Adrian Irving-Beer wrote a nice summary of mail handling including:

> When an MTA like sendmail, Postfix, etc. gets a mail, 
> it may do one of two things.  If it's configured to 
> have a "smart host" / "relayhost", it will simply 
> connect to that host, send all four pieces of info, 
> and let that server handle everything.  The server 
> must be set up to allow relaying from the sending host's IP address.

Does Postfix have any place in the incoming mail path?
Or should it be basically:
 - fetchmail to /Maildir for IMAP server 
 or
 - fetchmail to ~/Inbox for direct local use by KMail

If one is not filtering spam or the like, is there 
a need for (say) Procmail in the middle? 

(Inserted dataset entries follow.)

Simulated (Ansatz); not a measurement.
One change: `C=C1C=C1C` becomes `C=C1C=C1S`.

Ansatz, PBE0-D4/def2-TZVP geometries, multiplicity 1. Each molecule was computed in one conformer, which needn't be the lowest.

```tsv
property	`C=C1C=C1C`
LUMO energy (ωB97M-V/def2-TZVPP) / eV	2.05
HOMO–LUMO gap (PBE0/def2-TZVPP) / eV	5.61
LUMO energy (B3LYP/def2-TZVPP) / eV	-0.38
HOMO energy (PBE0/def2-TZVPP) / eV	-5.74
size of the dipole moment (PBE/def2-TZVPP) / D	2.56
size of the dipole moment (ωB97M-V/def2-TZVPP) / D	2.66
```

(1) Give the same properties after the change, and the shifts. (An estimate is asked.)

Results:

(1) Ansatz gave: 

If KMail could accept mail from the ISP's POP3 server, 
and do its own sorting afterward, does it need anything 
different when fetchmail is used to get the mail from 
the ISP first?

If fetchmail is now the entity (instead of the mail 
reader such as KMail) that's going out to 
the ISPs POP server, and a local IMAP server (say, 
Courier or Dovecot but not necessarily them if there's 
a better solution for just four people...), then the mail 
should just be dumped into <somewhere>/Maildir and 
the IMAP server worries about sorting it out and 
showing _copies_ to requesters that connect to 
(I forget the number of ) the IMAP service port, right? 

If IMAP is initially set up to be just /Maildir/Inbox, 
does one attack the IMAP server directly (or edit 
its config file) to introduce useful subdirectories 
like [OCLUG] and [SUSE] etc. for fetched mail, 
or does that get done at KMail and somehow told 
to IMAP server, or does it all happen in KMail's 
imagination and the IMAP server never needs to 
know that Mail that initially came into the Inbox 
is should hereafter be seen as living in a folder 
labelled [OCLUG] or a folder labelled [SUSE]?

My assumption was that the basic  
/Maildir/
        cur
        new
        history
directories would be augmented by instructions from 
the connecting mail-reader, to create the useful 
category directories and move received mail into 
them.  But other than Exchange at the office, I've 
never had an IMAP setup to play with and see what 
a working one looks like, needs, will tolerate... 

> (Note that this is also what Windows mail clients do; 
> they connect directly to their ISP's mail server, 
> send all the info, and let the server handle it.)

> If not, it will go through the recipient list.  
> Every recipient's domain is looked up, using a 
> DNS query for "MX" (Mail eXchange) records.  These 
> denote mail servers set up to handle mail for that
> domain.  It connects to each of these (port 25) 
> and sends the envelope sender, the list of recipients 
> that "reside" on that server, and the headers and body.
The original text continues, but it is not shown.